Humble As Ever

October 13, 2016 at 1:05 AM , , ,

“…And Moshe came and spoke all the words of this song in the ears of the people, he, and hoshea son of nun…” – Devarim 32:44

    ויבא משה וידבר את כל דברי השירה הזאת באזני העם הוא והושע בן נון – דברים לב, מד

The Torah recounts the first time that Moshe and Yehoshua jointly addressed Bnei Yisrael: “And Moshe came and spoke all the words of this song… he, and Hoshea son of Nun.”

Drawing from the three distinct sources, Rashi comments on this episode: “It was a Shabbos of joint leadership; authority was taken from one and given to the other (Sotah 13b). Moshe appointed a spokesperson for Yehoshua (to broadcast his lectures to the public,) so that he could teach in Moshe’s lifetime, so that the Jewish people would not say, “During your teacher’s lifetime you would not raise your head!” (Sifrei 31:1) And why does Scripture here call him Hoshea (for his name had long since been changed to Yehoshua [see Bamidbar 13:16])? To teach us, that he did not become haughty. Though he was given high status, he humbled himself as he had formerly (Sifrei 32:44).”

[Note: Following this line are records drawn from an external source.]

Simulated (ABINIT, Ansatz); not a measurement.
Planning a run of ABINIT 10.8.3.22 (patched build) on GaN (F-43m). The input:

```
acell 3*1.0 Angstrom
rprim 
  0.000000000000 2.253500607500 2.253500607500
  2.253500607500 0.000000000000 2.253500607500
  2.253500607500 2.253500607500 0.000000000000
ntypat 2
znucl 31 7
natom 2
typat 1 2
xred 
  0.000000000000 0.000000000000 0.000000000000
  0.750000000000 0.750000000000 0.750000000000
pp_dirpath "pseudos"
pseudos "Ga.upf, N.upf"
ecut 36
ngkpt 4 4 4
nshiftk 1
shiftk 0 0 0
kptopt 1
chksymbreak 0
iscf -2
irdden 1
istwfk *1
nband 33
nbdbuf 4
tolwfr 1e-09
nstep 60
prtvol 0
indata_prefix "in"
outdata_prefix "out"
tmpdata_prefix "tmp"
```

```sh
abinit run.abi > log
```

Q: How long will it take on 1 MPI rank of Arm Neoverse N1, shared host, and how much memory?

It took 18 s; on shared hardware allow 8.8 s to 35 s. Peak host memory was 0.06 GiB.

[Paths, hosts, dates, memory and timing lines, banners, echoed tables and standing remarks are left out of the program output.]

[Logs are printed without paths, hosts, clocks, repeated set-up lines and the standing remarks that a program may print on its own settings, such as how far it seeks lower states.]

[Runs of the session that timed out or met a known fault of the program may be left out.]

Rashi’s three points each answer a question that the previous one gives rise to.

Unlike any other transfer of leadership in the Torah and Prophets, where the successor began to lead only after his predecessor’s passing, Moshe and Yehoshua’s joint address was, in effect, a compromise on Moshe’s exclusive leadership—“Authority was taken from one, and given to the other.” Why was this exception necessary?


During his predecessor’s lifetime, Yehoshua was the quintessential follower. He was known as Moshe’s “attendant” (Shemos 33:11), and not as a leader. As such, the people might believe he was too meek to lead and say, “During your teacher’s lifetime you would not raise your head!” in Rashi’s words. It was therefore necessary to establish Yehoshua’s leadership—to raise his head, as it were—while Moshe was still alive.

But if the objective was to dispel the notion that Yehoshua was timid, why did the Torah revert to calling him Hoshea here, a name that recalled his early years as Moshe’s attendant, before it was changed to Yehoshua?

This illustrates Yehoshua’s extraordinary humility, says Rashi. The Torah calls him Hoshea here to underscore that despite Moshe specifically elevating him and imbuing him with the preeminence necessary to lead, Yehoshua actively maintained his trademark humility—“He humbled himself, as he had formerly.”